BASH’D – A Gay Rap Opera * Written and performed by Chris Craddock and Nathan Cuckow * Music by Aaron Macri * Directed by Ron Jenkins * The Zipper Factory Theater, New York City.
For degree of difficulty, I’d have to give Bash’d a 9.9. Can you really take a three-minute comedy sketch idea—two white guys calling themselves T-Bag and Feminem doing an outrageously gay rap number—and stretch it out into a 70-minute show without stultifying the audience? Amazingly enough,
Bash’d mostly pulls it off.
The show originated in 2000 as one song in a cabaret act by Nathan Cuckow, a gay
Mormon who grew up in conservative Calgary, Canada. As the character of Feminem, Cuckow described all the types you see in a typical gay bar—in rhymed couplets to a hip-hop beat. After he met Chris Craddock, a straight actor with a long history of doing gay drag shows like
Tranny Get Your Gun and Little Orphan Tranny, they turned the gay rap into a duet. That one song evolved into
Bash’d, a musical about two lovers and what happens when one of them gets gay-bashed and the other seeks revenge. The show debuted at the Roost, a popular gay club in Edmonton, and eventually made its way to fringe festivals in Toronto and New York. Now it’s installed for an open-ended run at the Zipper Factory, a funky Off-Broadway theater.
Nathan Cuckow (top) and
Chris Craddock (bottom, so to speak)
The tone of Bash’d is edgy, comedic, and in-your-face. Picture a
pale-faced Run-DMC in pink-and-white track suits chanting “Get off my fuckin’ back okay, I like to suck dick/Now fuck me in the ass and I’ll write rhymes about it.” And the execution is ingenious. The two terrifically talented actors play
several dozen roles, including MCs T-Bag and Feminem, a pair of star-crossed
lovers -- small-town Dillon and big-city Jack -- and a riotous rundown of twinks, drag queens, muscle-boys, lesbians, bears, fag hags, and chicken
hawks. All this to a continuous, sing-songy hip-hop beat that teeters on the edge of monotony without ever quite falling in.

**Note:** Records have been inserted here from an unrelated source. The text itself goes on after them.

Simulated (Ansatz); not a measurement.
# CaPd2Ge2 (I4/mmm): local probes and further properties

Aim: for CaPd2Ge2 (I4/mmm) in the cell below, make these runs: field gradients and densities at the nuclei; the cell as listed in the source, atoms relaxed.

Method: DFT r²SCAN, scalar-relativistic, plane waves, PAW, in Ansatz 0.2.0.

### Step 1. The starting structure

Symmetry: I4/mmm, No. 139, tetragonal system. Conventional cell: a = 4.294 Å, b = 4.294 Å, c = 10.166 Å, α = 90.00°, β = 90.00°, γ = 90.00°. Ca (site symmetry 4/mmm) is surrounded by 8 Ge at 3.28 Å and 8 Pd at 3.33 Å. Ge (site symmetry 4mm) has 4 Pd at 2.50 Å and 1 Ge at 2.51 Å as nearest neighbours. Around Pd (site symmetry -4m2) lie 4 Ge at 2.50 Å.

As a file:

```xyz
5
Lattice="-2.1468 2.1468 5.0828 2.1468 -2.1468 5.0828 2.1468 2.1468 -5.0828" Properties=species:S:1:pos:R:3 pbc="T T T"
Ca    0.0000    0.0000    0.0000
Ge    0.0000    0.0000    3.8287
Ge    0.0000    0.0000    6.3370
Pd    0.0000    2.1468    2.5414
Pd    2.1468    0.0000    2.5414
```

Like a hip-hop Terrence McNally play (how’s that for an oxymoron?), Bash’d goes through the list of classic scenes from gay life – first kiss, first sex, intro to gay books and movies, first relationship, first fight, coming out to parents, getting married, dealing with homophobia – skirting cliché only by condensing all this to economical rap rhymes. It doesn’t achieve, nor does it aspire to, the Shakespearean eloquence of Lin-Manuel Miranda’s remarkably fresh pop-rap hit
In the Heights, which won this year’s Tony Award for best musical on Broadway. Instead, it delivers its jokes, its affectionate critique, and its romanticism in smart, fleet bursts. Feminem: “WOOF sounds like a dog, or like Arsenio Hall/Man, WOOF doesn’t sound like a freakin bear at all.” T-Bag: “Yeah well, Gay culture is full of contradiction.”
Speaking of contradiction, I have one teensy reservation about Bash’d. It sets itself up as a kind of socially conscious drama addressing anti-gay violence. But the climactic plot turn has the gay guys killing a straight guy and being mowed down by cops and then, in the after-life, receiving a lecture about how violence begets violence: “Why don’t you save yourself some trouble, just walk away.” Uhhh, excuse me, but on what planet is there an epidemic of straights getting bashed by gays? If you’re doing fairy-tale revenge fantasy, go all the way. If you’re seriously addressing hate crime as a social issue, let’s tell the truth about who bashes whom.